Professional Fees. For the nine months ended June 30, 2015, professional fees were $16,963 compared to $148,914 for the nine months ended June 30, 2014. The June 30, 2014 figures included a one-time fee to promote the Company. Professional fees for the three months ended June 30, 2015, were $6,300 compared to $4,409 for the three months ended June 30, 2014.

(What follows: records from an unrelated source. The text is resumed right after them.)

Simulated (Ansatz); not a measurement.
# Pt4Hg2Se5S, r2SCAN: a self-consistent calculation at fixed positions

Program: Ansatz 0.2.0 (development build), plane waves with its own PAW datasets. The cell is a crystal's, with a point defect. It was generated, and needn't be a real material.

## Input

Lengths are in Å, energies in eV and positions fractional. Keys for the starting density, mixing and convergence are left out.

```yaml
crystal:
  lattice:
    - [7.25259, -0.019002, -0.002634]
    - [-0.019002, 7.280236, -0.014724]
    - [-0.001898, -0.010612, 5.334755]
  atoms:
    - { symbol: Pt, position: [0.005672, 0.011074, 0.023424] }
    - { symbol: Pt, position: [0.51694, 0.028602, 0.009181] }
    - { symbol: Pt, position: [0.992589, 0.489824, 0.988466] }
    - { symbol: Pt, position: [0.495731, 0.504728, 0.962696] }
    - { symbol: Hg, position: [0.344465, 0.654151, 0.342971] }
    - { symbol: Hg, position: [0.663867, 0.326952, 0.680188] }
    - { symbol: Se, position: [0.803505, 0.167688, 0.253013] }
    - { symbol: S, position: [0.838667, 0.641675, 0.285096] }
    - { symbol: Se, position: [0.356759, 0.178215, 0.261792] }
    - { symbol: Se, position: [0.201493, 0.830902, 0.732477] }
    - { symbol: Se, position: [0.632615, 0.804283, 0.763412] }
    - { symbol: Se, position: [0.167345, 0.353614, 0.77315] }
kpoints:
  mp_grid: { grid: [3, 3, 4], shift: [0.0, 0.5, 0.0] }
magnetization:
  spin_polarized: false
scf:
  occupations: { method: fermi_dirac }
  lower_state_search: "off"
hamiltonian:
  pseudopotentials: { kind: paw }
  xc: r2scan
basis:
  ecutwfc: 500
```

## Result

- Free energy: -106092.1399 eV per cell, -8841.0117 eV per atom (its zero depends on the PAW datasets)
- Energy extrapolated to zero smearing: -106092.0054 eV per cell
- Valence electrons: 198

Officer Compensation. For the nine months ended June 30, 2015, officer compensation was $269,247 compared to $105,095 for the nine month period ended June 30, 2014. Unpaid salaries were not accrued for the nine month period ending June 30, 2014 which accounts for the difference. For the three months ended June 30, 2015, officer compensation was $87,249 compared to $38,250 for the same period June 30, 2014. Again, the difference in the two periods was that the unpaid salary was not accrued. On October 1, 2013, the Company entered into employment agreements with Robert Rico, CEO and Calvin Lewis, VP. The contracts each have a term of 5 years with a base salary plus a bonus of 2% of sales annually. The annual base salaries are as follows:
Robert Rico | $ | 175,000 | ||
Calvin Lewis | $ | 150,000 |
18 |
Selling, General and Administrative Expense. For the nine months ended June 30, 2015, selling, general and administrative expense was $86,128 compared to $112,627 for the nine months ended June 30, 2014. The nine month period ending June 30, 2014, was much larger due to a one-time charge of $63,650 for consulting fees. Selling, general and administrative expense for the three months ended June 30, 2015, was $38,330 compared to $24,688 for the three months ended June 30, 2014.
Loss from Operations:
Loss from operations was $365,213 for the nine months ended June 30, 2015, compared to Loss from Operations of $366,392 for the nine months ended June 30, 2014. The loss from operations for the three months ended June 30, 2015, was $131,988 compared to $67,347 for the three months ended June 30, 2014.
Interest Expense:
Interest expense for the nine months ended June 30, 2015, was $207,810, and is derived from the convertible debenture debt carried by the Company. For the nine months ended June 30, 2014, the interest expense was $25,838. The interest expense for the nine months ended June 30, 2015, is higher due to a $27,500 interest penalty assessed on one of the debentures along with the recognition of financing costs in the change in fair value of embedded derivative liability. Interest expense for the three month period ended June 30, 2015 is $12,694, compared to interest income of $508 for the three month period ended June 30, 2014.
Net Loss:
Net Loss from operations for the nine months ended June 30, 2015, was $132,230 compared to a loss of $1,100,179 for the nine months ended June 30, 2014. The greater loss for the nine months ended June 30, 2014 is due mainly to a loss on the change in fair value of embedded derivative liability of $632,949 and loss on assumption of debt of $75,000. The net loss from operations for the three months ended June 30, 2015, was $31,805 compared to a gain of $567,136 for the three months ended June 30, 2014. The gain in the three months ended June 30, 2014, again is due to a gain on the change in fair value of embedded derivative liability.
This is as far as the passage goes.